The historic market town of Barnard Castle is dotted with carved stone boars. Perched above windows, and embedded in walls, these mysterious carvings are the distinctive mark of one England's most famous kings - Richard III.

15th December 2020 Heritage

If you’ve ever wandered through the historic streets of Barnard Castle with open eyes, you just might have come across a mysterious carving of a boar. You might not have wasted another thought on that discovery, until you saw another image of a boar. At spotting a third, you might start to wonder ‘What’s the deal with all these boars?!’

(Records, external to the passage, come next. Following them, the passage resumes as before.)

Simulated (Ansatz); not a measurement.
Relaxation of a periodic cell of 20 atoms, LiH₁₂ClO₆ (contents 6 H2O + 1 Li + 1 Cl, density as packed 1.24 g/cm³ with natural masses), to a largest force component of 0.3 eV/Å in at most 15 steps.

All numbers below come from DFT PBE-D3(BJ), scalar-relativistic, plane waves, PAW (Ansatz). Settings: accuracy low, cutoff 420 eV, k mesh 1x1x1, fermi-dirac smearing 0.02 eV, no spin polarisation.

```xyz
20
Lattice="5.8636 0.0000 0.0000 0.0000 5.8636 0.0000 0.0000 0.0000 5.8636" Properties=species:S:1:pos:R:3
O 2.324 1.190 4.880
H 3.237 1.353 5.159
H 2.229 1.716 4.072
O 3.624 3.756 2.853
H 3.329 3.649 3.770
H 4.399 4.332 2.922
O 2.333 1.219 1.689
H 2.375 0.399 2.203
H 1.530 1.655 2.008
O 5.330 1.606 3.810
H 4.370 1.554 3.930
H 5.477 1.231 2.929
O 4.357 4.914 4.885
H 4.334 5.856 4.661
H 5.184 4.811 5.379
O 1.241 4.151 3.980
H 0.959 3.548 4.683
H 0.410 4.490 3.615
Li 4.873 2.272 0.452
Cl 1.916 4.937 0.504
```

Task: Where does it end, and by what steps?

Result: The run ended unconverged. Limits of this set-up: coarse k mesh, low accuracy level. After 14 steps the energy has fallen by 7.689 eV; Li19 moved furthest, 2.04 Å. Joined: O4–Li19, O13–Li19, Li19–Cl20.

To answer that question, we have to travel back almost 600 years into the 15th century where we meet Richard, Duke of Gloucester – later King Richard III and the last King of England to die in battle…

Traces of Richard III

What’s this king got to do with our strange boar carvings? Well, Richard’s emblem was… you guessed it! A white boar.

Barnard Castle, named for its founder Bernard de Baliol, was built in the 12th century. In the following years, the castle was constantly under threat from Scottish attack, well into the 13th century. Its fortunes soon changed when its lord John Baliol the Younger briefly became King of Scotland but he was swiftly taken prisoner by the English and exiled in France. Although the Bishops of Durham kept trying to claim it as their own, the castle was gifted by King Edward I to the Beauchamp family, and after passing through several generations, it finally came into the possession of Richard. Well, a Richard.

This was Richard Neville, a figure renowned for being a key player in the War of the Roses, and possessor of Barnard Castle through his wife Anne Beauchamp. After his death at the Battle of Barnet in 1471 it passed to his son-in-law, Richard Plantagenet Duke of Gloucester.  As Lord of Barnard Castle Richard of Gloucester spent time here improving the castle, modernising the kitchens and accommodation with a variety of stylish new windows and appartments! He also had big plans for the church of St Mary’s…

Richard with his wife, Anne Neville. It was his marriage to Anne that led to his inheritance of Barnard Castle. // Source: Wikimedia Commons

Richard’s lordship of the town was pretty much a blessing for St Mary’s Church. He took a special interest in the building and spent considerable time and money on making his mark. Before long he had set about creating St Mary’s as a College with its own Dean, choir and priests – a kind of mini-cathedral for Teesdale! His interest and generosity literally lifted St Mary’s up, creating a brighter, bigger and more beautiful church for the townspeople. Not only did he set up a new north porch entrance but also wider aisles, a stunning archway into the chancel (with the sculpted faces of his brother King Edward IV and himself) and yet again, more windows, flooding the church with light! Unsurprisingly, one of his boar badges was also featured next to a side-window…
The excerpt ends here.